Format: DVD from Cortland Public Library on gigantic television.
Gore Verbinksi has a surprisingly good track record as a director. Not many people could create an entertaining movie out of a Disney ride, after all. Verbinski’s latest, Good Luck Have Fun Don’t Die, is a similar sort of project. This is a movie that shouldn’t work in a lot of ways, but does in spite of itself. It’s also a movie that you can point to when people complain that all movies are the same or that Hollywood is just producing remakes and sequels.
That said, there are certainly going to be people who will tell you that Good Luck Have Fun Don’t Die is in many ways a very long episode of Black Mirror, and there are certainly times when that seems to fit. There are also moments where it is far too surreal for Black Mirror, but much of it has the same feel. It’s darkly comic like many episodes and is very much a warning against technology, AI in specific. And there are strong connections to other movies and stories. There’s a lot of 12 Monkeys here just for a start, and the opening sequence is reminiscent in many ways of Pulp Fiction.
This is also a movie where a strict accounting of the plot would take several thousand words, and nobody here (including me) is signing up for that. So I’m going to hit the broad strokes of this for a couple of paragraphs and then we’ll move on to the actual critical bits of this.

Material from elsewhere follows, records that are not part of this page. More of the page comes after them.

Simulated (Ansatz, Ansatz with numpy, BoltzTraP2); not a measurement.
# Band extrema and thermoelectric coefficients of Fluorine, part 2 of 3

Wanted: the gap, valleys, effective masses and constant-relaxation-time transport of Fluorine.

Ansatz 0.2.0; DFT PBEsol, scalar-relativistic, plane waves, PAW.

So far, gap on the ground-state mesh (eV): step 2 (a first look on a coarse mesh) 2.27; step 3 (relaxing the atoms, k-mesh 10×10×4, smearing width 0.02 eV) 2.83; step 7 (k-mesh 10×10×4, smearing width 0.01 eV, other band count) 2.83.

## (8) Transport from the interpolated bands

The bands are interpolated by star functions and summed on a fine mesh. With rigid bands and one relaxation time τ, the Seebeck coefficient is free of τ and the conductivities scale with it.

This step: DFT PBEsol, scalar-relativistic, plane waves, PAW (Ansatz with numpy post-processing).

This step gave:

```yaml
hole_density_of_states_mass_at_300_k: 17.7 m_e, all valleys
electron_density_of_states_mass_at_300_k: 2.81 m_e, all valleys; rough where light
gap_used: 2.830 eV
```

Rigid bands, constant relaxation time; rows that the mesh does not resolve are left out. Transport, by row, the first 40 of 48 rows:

One night in a Los Angeles diner, a man (Sam Rockwell, and referred to as The Man from the Future) wearing a transparent trench coat and mismatched shoes and strapped with what clearly looks like a bomb walks in. He tells the patrons that this is not a robbery, but a sort of intervention. The world is about to go to hell—an AI is about to be invented that will essentially spell the end of human civilization. In the future, where he is from, half of the population has died, and the other half essentially lives in an AI-generated world. He has been to this diner more than 100 times on this night, trying to find the right combination of patrols to get him to the correct way of stopping the AI.
This time, his team is going to consist of married couple Mark and Janet (Michael Peña and Zazie Beetz), Uber driver Scott (Asim Chaudhry), grieving mother Susan (Juno Temple), Scout leader Bob (Daniel Barnett), and suicidal loner Ingrid (Haley Lu Richardson). We’re going to see a little backstory on a few of these people, all of which will play out by the end. Mark and Janet are teachers who experienced a revolt of students all mesmerized by their phones. Susan’s son has been killed in a school shooting, but has been revived as a clone, who looks like her son but very much doesn’t act like him. Ingrid is allergic to technology, and has lost her boyfriend to a virtual world. Over the course of the night, the group will be attacked by pig mask-wearing assassins, hordes of rampaging teens, police, and a few Stay-Puft Marshmallow Man-type creations that are genuinely better left unspoiled.
The truth is that Good Luck Have Fun Don’t Die is not an episode of Black Mirror. It is a mashup of several potential episodes. While the overarching plot—an AI that will effectively destroy society—is certainly a potential episode, so too are Mark and Janet being attacked by zombie-like students. Susan dealing with a son who has been cloned and returned, but is also forced to speak ads on a daily basis and who has only a couple of personality traits feels like its own episode. A woman allergic to tech and wi-fi with a boyfriend addicted to tech and wi-fi feels like its own episode as well.
Good Luck Have Fun Don’t Die in many ways is most reminiscent to me of Don’t Look Up in terms of its overall theme. Both of the movies clearly want do be deeply sardonic and blackly comic (and this one is better). Both are commentaries on society, using some clear exaggeration to discuss a clear issue with modern human behavior—science denial in the one case and rampant use of social media, phones, and AI in the other. Both want to drill into that deeper message. It’s not a mistake that the teens are shown to be essentially zombies, or that Susan’s cloning of her son is an artificial experience in customer service, and a callous experience that continues with other parents.
This is satire, and it’s pretty good satire. Sam Rockwell is one of the best actors working right now, and his delivery throughout this is evidence of that case. The whole cast is good (Juno Temple picks good projects and does them well), but it’s Rockwell’s movie, and his combination of resigned pessimism and desperate hope works perfectly.
This was fun. I wanted to like it a lot, and it turns out that I did. That feels rare these days.
Why to watch Good Luck Have Fun Don’t Die : Sam Rockwell is one of the best actors in the game.
Why not to watch: It’s a mash-up that may not work for you.